We’re excited about the future of these two communities and we have eager and motivated community leaders ready to work with us. 
 
February 26, 2013
Microloans, pastries & her children's education
Gertrude Bernardin is a courageous young woman living in Cap Haitien, in northern Haiti. Growing up in a working class family, her mother sold produce on the market and her father was in the military.
 
She is a mom to two teenage boys, both of whom are now in secondary school. She went to secondary school but did not graduate. It was then that she decided to become a pastry chef, because she really loves to cook.
 
Several months ago, some neighbors invited her to take part in a FINCA ‘village bank.’ She accepted their offer and received her first loan soon after.  She has managed that loan successfully, and now is on her fourth loan from FINCA, for 10,000 gourdes or $238. She feels great with the other members of her lending group, and is really proud to be a member of FINCA. She feels she is learning a lot from her loan officer and thinks it is good for her both financially and socially, to belong to this village bank.
 
Gertrude regularly purchases flour, sugar, milk and eggs to make pastries that she sells on the streets and in public markets. She also sells to private supermarkets who request her pastries every day. Her business has recently begun to gain more notoriety, and occasionally she receives special requests from clients to cater events or weddings.
 
Gertrude is a single mother and the sole provider for her small household of herself and her two sons (14 and 17 years old). The elder son is completing his senior year this year, and hopes to study to be a doctor. Gertrude hopes with all of her heart that she will be able to pay for his education. The younger son wants to be an engineer. Thanks to FINCA’s loans, she hopes her business will continue to grow so she can realize her dreams for her sons.
 
February 21, 2013
Community celebrates launch of Vibrant Village projects in Northern Haiti

By Matt Van Geest

As the sun started to set, the crowd was buzzing, excited for that first goal.
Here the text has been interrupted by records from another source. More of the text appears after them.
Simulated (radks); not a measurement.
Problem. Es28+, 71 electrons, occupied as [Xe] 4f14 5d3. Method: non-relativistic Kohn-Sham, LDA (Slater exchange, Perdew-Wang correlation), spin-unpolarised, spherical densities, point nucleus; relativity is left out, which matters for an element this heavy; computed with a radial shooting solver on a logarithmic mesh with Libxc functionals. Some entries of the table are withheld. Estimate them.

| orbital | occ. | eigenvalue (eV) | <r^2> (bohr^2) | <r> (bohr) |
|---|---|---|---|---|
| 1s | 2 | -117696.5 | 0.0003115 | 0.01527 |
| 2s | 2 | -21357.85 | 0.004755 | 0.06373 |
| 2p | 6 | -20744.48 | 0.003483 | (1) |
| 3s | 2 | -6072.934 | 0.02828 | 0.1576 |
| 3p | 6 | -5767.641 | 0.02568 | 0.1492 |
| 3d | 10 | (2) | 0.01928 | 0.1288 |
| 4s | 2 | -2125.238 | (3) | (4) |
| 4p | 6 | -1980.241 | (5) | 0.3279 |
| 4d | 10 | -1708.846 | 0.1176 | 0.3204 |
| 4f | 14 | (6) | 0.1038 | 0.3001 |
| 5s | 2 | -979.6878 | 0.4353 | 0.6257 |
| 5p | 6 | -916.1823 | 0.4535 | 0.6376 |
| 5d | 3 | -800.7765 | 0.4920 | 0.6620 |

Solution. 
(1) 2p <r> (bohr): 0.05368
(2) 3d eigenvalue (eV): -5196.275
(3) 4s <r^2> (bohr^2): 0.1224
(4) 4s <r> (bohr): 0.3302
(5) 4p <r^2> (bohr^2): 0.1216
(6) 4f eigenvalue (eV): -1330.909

The players fought tirelessly for the pride of their team so they could emerge champions. Finally, a goal!  A few minutes later, another goal and the first half ended tied 1-1. The players went into the half tired, but eager to get back out on the pitch. The halftime show was fun for all. Beyoncé wasn’t available, but the singing contest with themes on cholera prevention, the foot races and the musical chairs competition kept the crowd excited.

Haitians love soccer and this event was no exception. Hundreds of people came out to watch the final championship games of the week, one in the village of Phaeton and one in Paulette, the two communities where Vibrant Village is focusing its efforts in northern Haiti.  The event was designed as a celebration, both of the coming Carnival season and of Vibrant Village’s projects. We had spent the past few months in weekly meetings with community members to work on identifying their hopes and dreams for the future. This event was an opportunity to share those dreams with the broader community, to celebrate the completion of the revitalized water system, our first project in addition to our regular feeding program, and to just to let go for a day.

The community was grateful for the day. It was an endless flood of “Mesi Mesye Matye’s” or “Mesi Fondasyon Vilaj Vivan” (Thank you Mr. Matthew, Thank you Vibrant Village Foundation). A group of women who had been very active in the community meetings also made the extra effort of getting matching t-shirts that said “Merci FVV”, or “Thanks VVF.” That was a highlight for me.

The event marked new projects and the beginning of the newly established plans for 2013, as well as strategies and ideas for the next five years for both communities, and we intend to be working in these communities for the long haul.

The final score . . . well, it was a tie and went into shootouts . . . but what really matters is that this was a celebration of the hopes and dreams of these two communities for their future.